Tuesday, August 28, 2018

Epistemic Responsibility 010: Gullibility (Elizabeth Fricker)

School has started, and an initial essay on testimony is perfect for the theme of this series.

Fricker, Elizabeth (1994). "Against Gullibility," in B.K. Matalal and A. Chakrabari (eds.) Knowing from Words, pp. 125-161, Kluwer Academic Publishers.

This article is difficult to understand. Fricker loaded up the front 65% of the article with a lot of preparation work that I found difficult to understand without a hint as to what she was preparing it for. It was like looking at the blueprints for a foundation without any idea of what was going to be built on it.

What she ultimately built on her foundation is the idea that listeners had an obligation to assess the trustworthiness of testifiers. More specifically, if one hears testimony and acquires a belief as a result, this belief is not justified (that is, it fails to count as knowledge) unless the listener has done due diligence in determining whether or not the speaker can be trusted.

Recall that the thesis that I am currently finding attractive says that the justification with respect to a justified belief is a moral justification. An agent's belief that p is epistemically justified if and only if it is morally justified.

I will grant at the start that I am proposing this only tentatively at the moment. I suspect there may be some serious problems with it. However, I have not found them yet.

Put in terms of desirism, this principle would state that a belief is justified if and only if a person with good desires and lacking bad desires would have acquired that belief

Fricker's account fits this model. A person with good desires and lacking bad desires would not accept testimony blindly. Moral responsibility requires that she take a look at the testimony and assess its likely quality.

In earlier postings in this series, I looked at the case of a person who glances at a clock and determines that the time is 11:56. As it turns out, the clock is stopped. However, our agent happened to look at the clock at 11:56 and, on the basis of the clock's testimony, adopted the belief that the time was 11:56. This is a true belief. It is justified by looking at the clock. Therefore, according to the standard view, the agent knows that it is 11:56, even though he acquired the belief by looking at a stopped clock.

I objected to that account on the grounds that the belief was not, in fact, justified. I illustrated this by increasing what was at stake. In my case, the agent was required to perform an action at 12:04 to avoid dire consequences. Such an agent, I argued, had an obligation to determine if the timepiece was reliable, if he had an opportunity to do so. These standards turned out to be exactly the standards that Fricker defended in her article. They amount to an obligation to look for defeaters - evidence that the testifier (in this case, the clock) could be trusted. An agent who does not do this cannot be said to have a justified belief.

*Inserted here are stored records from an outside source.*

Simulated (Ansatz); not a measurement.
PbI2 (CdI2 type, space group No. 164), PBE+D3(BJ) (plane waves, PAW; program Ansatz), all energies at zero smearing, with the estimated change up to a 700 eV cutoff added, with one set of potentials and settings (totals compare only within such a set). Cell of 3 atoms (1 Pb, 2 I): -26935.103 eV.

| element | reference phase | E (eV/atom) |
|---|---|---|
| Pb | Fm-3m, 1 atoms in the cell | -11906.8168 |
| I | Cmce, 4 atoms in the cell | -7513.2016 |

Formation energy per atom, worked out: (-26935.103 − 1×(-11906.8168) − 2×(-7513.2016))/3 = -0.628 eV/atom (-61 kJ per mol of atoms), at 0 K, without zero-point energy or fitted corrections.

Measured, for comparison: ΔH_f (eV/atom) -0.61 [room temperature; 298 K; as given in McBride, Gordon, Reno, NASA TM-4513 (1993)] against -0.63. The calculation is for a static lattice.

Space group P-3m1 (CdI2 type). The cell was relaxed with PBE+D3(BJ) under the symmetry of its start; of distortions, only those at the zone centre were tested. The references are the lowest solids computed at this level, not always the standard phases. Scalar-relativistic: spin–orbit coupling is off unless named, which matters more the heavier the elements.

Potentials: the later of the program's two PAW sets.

It is certainly the case that his claim, "I knew that it was 11:56" would not hold up in a court of law against a charge of negligence. And, yet, if he truly did know, then it should be able to hold up in a court of law.

So, I think I can rely on Fricker's article as providing support to my thesis. Though, now that I have gotten to the end and I know what she was arguing for, I will need to return to the beginning to give an intelligent assessment to the foundation on which she built this conclusion.